Kashmir crisis: Is redeployment of army the only option left to tackle the unrest?
History will tell us that deployment of the forces is hardly the panacea to deal with insurgency and build confidence. Governance, development are a better bet.

His father, the police officer, baffled by the volley of unexpected questions, had no answers. The elder child came to his rescue: “These are just mosquito bites.” “I was shocked and dumbfounded. I couldn’t imagine this has reached my house, my kids,” the officer told ET Magazine.
The bloody unrest in Kashmir has entered its third month, with people experiencing the longest curfew and communication blockades in recent history. The police, army and paramilitary forces have killed 78 civilians and injured more than 10,000, including more than 2,000 possibly blinded, even as protests continue across the Valley, with participation from the unexpected fringe areas of north and south Kashmir and Chenab and Pir Panjal region.
Since July 8, the distance between Kashmir and New Delhi has increased by many light years. The non-quantified “sky is the limit” promise of former prime minister PV Narasimha Rao and the unexplained “Insaniyat, Jhamooriyat and Kashmiriyat” of AB Vajpayee, which the current PM chose to echo, have over the decades only resulted in contrary interpretations that suit those decoding these truisms.
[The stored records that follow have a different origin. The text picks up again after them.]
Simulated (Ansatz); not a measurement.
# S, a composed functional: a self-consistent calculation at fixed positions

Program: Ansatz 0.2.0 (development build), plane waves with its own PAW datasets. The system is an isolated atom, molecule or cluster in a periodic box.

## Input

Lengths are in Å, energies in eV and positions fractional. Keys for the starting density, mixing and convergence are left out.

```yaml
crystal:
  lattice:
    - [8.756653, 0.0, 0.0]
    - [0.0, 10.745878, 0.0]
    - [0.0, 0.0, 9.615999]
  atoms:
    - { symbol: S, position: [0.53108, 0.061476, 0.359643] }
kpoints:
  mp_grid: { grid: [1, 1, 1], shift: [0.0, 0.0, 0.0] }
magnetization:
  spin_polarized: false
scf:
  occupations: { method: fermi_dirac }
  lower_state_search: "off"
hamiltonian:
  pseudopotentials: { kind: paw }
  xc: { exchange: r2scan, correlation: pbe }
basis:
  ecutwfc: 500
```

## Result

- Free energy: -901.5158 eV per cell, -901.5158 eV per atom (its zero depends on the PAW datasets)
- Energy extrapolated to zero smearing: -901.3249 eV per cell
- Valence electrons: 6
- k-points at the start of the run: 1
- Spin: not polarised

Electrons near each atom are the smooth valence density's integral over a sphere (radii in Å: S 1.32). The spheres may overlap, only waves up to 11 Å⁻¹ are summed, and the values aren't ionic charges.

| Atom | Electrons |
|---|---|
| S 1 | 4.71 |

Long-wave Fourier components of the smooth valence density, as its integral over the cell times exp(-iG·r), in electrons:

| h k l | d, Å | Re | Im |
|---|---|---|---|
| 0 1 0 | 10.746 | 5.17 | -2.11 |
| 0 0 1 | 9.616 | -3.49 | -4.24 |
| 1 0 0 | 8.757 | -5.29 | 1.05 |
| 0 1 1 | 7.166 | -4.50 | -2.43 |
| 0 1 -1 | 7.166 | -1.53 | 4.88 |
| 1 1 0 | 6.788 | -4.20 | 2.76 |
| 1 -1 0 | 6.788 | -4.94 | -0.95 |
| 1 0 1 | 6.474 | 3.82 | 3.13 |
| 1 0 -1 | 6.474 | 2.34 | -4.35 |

The Mehbooba Mufti-led PDP-BJP government in the state continues to live in denial, perhaps resigned to Murphy’s Law: that anything that can go wrong will go wrong. Action plans with ostensibly new points keep getting made, but don’t succeed in breaking new ground.
PM Narendra Modi invoking humanity, democracy and the Kashmir ethos a la Vajpayee, a visit by Union home minister Rajnath Singh — another comes up next week — followed by the visit of an allparty delegation of parliamentarians have resulted in little progress.
The failed attempt of non-BJP delegation members to initiate a dialogue with jailed Hurriyat leaders only resulted in the home minister (who led the delegation) distancing himself from the move with “neither did we say yes, nor did we say no (to some members trying to meet Hurriyat leaders)”. To put it mildly, the Centre and the non-BJP members of the delegation weren’t on the same page on the issue of engaging with the separatists.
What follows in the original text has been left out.